Up to 2,000 people from Britain's Diego Garcia and other islands in the Chagos archipelago were uprooted and shipped to Mauritius more than 30 years ago after a deal to build a U.S. air base which has since been used in the war on Iraq.
       They lost a case for compensation and the right to return home at Britain's High Court in October, but have vowed to fight on.
       On Wednesday, more than 100 men, women and children sat in scorching heat by the British High Commission in Port Louis, holding placards saying ''We want to return to our native land'' and ''36 years of misery due to British interests is enough.''
       ''Today is U.N. Human Rights Day and we want to highlight the human rights violations that we have faced by the British and Americans when we were forced from our homes over 30 years ago,'' Olivier Bancoult, chairman of the Chagos Refugee Group told Reuters.

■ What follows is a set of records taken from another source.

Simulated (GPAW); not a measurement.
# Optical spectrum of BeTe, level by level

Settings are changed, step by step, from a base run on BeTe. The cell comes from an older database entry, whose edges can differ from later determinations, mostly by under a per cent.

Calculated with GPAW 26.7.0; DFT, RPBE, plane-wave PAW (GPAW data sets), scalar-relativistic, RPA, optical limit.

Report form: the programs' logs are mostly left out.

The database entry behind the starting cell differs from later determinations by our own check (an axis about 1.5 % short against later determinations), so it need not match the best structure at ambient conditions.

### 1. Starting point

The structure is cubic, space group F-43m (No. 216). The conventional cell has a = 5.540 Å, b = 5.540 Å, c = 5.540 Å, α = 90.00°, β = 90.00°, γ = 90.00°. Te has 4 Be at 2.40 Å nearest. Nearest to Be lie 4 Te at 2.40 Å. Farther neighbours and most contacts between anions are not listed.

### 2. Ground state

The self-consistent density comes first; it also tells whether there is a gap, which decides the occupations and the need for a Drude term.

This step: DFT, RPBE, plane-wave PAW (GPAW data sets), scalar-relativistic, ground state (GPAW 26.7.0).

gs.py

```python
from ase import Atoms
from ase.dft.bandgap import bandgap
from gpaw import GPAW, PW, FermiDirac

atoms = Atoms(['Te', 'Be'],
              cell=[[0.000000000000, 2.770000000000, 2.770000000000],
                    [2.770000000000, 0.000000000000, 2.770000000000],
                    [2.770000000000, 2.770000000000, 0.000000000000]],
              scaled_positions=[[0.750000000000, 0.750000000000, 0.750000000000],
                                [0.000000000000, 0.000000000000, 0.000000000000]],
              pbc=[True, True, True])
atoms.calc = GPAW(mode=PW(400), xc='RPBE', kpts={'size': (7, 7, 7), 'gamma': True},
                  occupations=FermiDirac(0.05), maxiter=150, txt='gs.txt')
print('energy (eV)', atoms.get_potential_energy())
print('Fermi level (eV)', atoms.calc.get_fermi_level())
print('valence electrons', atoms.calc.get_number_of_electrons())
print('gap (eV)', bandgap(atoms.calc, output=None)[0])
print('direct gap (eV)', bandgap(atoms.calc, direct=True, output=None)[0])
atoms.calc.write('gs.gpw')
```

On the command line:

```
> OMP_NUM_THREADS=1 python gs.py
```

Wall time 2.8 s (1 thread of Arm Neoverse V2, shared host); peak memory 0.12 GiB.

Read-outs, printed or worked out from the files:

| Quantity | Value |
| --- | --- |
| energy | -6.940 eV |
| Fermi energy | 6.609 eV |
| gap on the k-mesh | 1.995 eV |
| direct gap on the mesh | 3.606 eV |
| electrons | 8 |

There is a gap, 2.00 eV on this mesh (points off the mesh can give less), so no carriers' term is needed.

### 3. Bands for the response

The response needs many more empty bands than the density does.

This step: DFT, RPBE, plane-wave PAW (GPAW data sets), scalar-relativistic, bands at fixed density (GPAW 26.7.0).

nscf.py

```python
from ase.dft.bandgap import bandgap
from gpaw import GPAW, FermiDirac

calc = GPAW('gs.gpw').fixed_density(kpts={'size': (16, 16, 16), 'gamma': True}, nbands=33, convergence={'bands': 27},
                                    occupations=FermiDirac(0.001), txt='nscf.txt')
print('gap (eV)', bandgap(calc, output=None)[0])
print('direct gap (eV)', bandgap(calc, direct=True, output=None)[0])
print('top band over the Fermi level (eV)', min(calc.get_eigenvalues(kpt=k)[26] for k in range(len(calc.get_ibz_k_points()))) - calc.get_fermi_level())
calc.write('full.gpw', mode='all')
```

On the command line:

       ''The British government dumped us in the slums of Mauritius and we want them to know that we are still here and that we won't go anywhere until they right the wrongs they committed against us.''
       Bancoult said the Chagossians had presented a letter to the British High Commission, U.S. embassy and United Nations.
       Many of the islanders, who once led a simple but comfortable life fishing and coconut farming, are unemployed in Mauritius or working as manual labourers.
       The islanders and their descendants -- numbering about 5,000 -- won a victory in 2000 when the High Court ruled they should be granted full British citizenship.